Frederick Lee portrait painted by Tadeusz Kosciuszko. Only illustration of a cutter captain known to exist. Courtesy of Henry Whitfield State Museum, Guilford, CT.

Captain Frederick Lee
(1776–1831)

Born and raised in the Neck River area of East Guilford, Frederick Lee spent much of his life aboard ships and far from home. He was a master of sloops, schooners, and brigs, many of which were built in Madison for use in the coastal trade. In 1797, while he was still a private merchantman, he carried aboard his vessel, the Adriana, the brilliant Polish military hero and engineer Thaddeus Kosciusko, who was returning from London to the United States for a post-Revolutionary tour.

In 1809, Lee, then 43 years old, was commissioned by President James Madison to serve as a master in the US Revenue Cutter Service, a predecessor to the US Coast Guard. Lee's newly inaugurated 130-ton schooner Eagle II was fitted with a crew of twenty-five men and six cannon. Organized under President Washington to collect taxes on goods that were carried into United States ports, the Revenue Cutter Service was also responsible for defending American vessels against the piracy of foreign interests.

 

Defense of the Revenue Cutter Eagle courtesy U.S. Coast Guard

Two years into the War of 1812, while most of the East Coast was under a British Navy blockade, Captain Lee and his crew went to the rescue of an American merchant ship sailing out of New Haven. The opposing British brig forced Lee and his crew to beach their cutter. Lee and his men took a position at the top of a bluff on Long Island and exchanged musket and cannon fire with the British throughout the day and night. Unable to force Lee and his men off the bluff, the British took the Eagle. Nevertheless, the unstinting efforts of Captain Lee and his crew were applauded, and the story was reported in newspapers around the country, bringing fame to the Eagle's crew.
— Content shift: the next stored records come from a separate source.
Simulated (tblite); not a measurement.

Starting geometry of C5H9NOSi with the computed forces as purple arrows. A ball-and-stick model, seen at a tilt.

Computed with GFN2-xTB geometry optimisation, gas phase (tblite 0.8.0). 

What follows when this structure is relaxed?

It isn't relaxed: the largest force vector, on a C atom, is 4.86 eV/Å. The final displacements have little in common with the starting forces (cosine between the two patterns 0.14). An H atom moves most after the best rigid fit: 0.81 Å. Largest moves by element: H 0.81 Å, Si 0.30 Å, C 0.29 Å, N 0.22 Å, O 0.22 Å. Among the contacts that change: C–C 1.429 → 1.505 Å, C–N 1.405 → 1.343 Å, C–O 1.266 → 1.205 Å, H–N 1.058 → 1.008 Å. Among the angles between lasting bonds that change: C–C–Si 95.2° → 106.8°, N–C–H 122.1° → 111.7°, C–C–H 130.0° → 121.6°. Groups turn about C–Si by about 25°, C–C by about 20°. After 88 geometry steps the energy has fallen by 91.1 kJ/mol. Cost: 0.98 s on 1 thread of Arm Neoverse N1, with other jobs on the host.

Memorial plaque, Madison historic green

 

After the war ended, Lee served in the cutter service for another fifteen years as the master of a newly built Eagle. He resigned in 1829 at the age of sixty-three. Within one year, he was serving in the Connecticut State legislature as one of New Haven County's representatives.

Lee was affiliated with many civic projects that were of benefit to the town. Among these were the development of the Durham-East Guilford Turnpike and the West Wharf. Perhaps the grandest of his achievements on behalf of his fellow citizens was the establishment, in 1826, of Madison as an independent town. Lee died in 1831 at the age of sixty-five. He left behind a rich legacy of ideals and projects that contributed to the betterment of the town of Madison.